The Era Dream

It was another military dream. Multitudes of military members were there. Almost all were Air Force members, as I had been. I knew many of them, but not all.

Some Army personnel and people from the other armed forces were in the group. They were very few. We were all attired in service-dress uniforms. My wife was with me, and my friends had their wives and children present. I realized it was a mass celebration.

It was in a huge, haphazard building with multiple levels. Some levels were connected by ladders. Others used stairs or elevators. Some of it was outside, or had rooms that were open to the outside.

Some people shunned me or were antagonistic, but others acknowledged and defended me. The first group disappointed me, and was the larger group, but the second group pleased me.

I didn’t stay with either group, though. With my wife holding my hand, I went up and down the ladders and stairs, passing between levels on my own. I said hello to friends, and some returned the greeting. As I did this movement and talked to others, I began understanding, this was a gigantic retirement gathering. With that, I saw a setting sun and realized, an era was ending.

Then I awoke and thought of the dream with sadness. A part of me reflected, the past is gone.

We’re going forward.

Then Again

I didn’t know what I was going to write today. I knew I had a scene in progress. In theory, there was another scene ahead. With it in mind, I was puzzling around what do I write today to get there, and considered just jumping ahead to write that scene.

That didn’t feel right to my instincts, though, so I sat down, and started typing from where the last sentence left off. Once again, I went off in an unanticipated, unexpected direction. When, twenty pages later, I finished the scene and stopped, I was pleased and touched by what had happened. It was so in character with the series and novel in progress. I hadn’t planned it; the characters and muse seemed in control. Intellectually, I know, it must be me, right? I’m the one with the brain behind the skull and fingers on the keyboard, but the writing had that dreamlike flow, as if I was a pipe and it was just being pumped through me.

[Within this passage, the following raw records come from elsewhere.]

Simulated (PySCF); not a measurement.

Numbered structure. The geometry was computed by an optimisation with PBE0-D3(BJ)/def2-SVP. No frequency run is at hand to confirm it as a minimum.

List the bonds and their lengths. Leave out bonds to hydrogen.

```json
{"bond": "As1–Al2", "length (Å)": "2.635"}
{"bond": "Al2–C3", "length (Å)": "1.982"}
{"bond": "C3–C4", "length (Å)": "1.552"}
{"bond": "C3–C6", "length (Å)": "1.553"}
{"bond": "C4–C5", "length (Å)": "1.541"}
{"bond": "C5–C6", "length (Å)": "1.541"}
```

It’s unnerving, honestly, because I wonder if I’m not a little crazy. (Okay, I concede that I’m a little crazy; I suppose what’s in question is how crazy I might be.) I like what I wrote, and I worry that others won’t like it. Then again, I don’t care. Some readers won’t; some readers will. The words are out there as part of the record, subject to the editing and revising processes just like everything else.

Now — amazing, I’ve been here for over two and half hours. My rear end is in pain from sitting. I still have coffee in that twelve ounce mug. An oily film covers the coffee’s cold surface.

Time to drink up, mask up, and call it done for another day of writing like crazy.

The Smoke

It’s a new habit. Reaching the corner where my street meets Siskiyou, I look left.

Although there’s a soft, steady down slope, it’s a straight shot into downtown Ashland. I know that two miles away is the Ashland Springs Hotel’s yellow building. I can’t see it today. I can see the first traffic light, at Walker. That’s just under a mile away. With today’s smoke, the prevailing visibility is about a mile away, as it has been for the last three days.

Fires ring our valley, sending smoke into it. Most of the fires started on July 15 when lightning strikes lit the dry brush and trees.

Although it’s the third year that I’ve been forced to do this, I’m not used to wearing a mask to walk around. We used to do it in the military as part of our war games, during simulated attacks. They were never fun. Neither is this.

Thoughts about the fire’s causes are inevitable, as are hopes and worries for the other people driven from their homes by the fires, and fears for the animals, and concern for the land. Thoughts about the firefighters out there fighting the fires on our behalf arise, along with thoughts of thanks.

Containment is the word of the month, followed closely by conflagration. When will the fires be contained? The closest, the Hendrix Fire, isn’t that large, just one thousand plus acres. Nine miles away, it’s thirty percent contained, but it’s not the fire delivering most of this smoke. That’s an accumulation from all the fires to the north and west.

What’s striking is how the smoke changes Ashland’s character. Outdoor events are canceled, curtailed, or moved indoor, if possible. There are fewer hikers and walkers, because part of the Pacific Coast Trail is also closed. Cyclists, usually so common, are rarely seen. With the diminished visibility, we can’t see the mountains. Ashland could be a plain town, or one on the seashore.

You’d never know it, with this smoke.



Floofherent (catfinition) – cat logic (also sometimes applied to dogs).

In use: “By  the pet’s floofherent process, it made complete sense that when food was put on the table, some of it belonged to her as well as the people. After all, wasn’t she a part of the family?”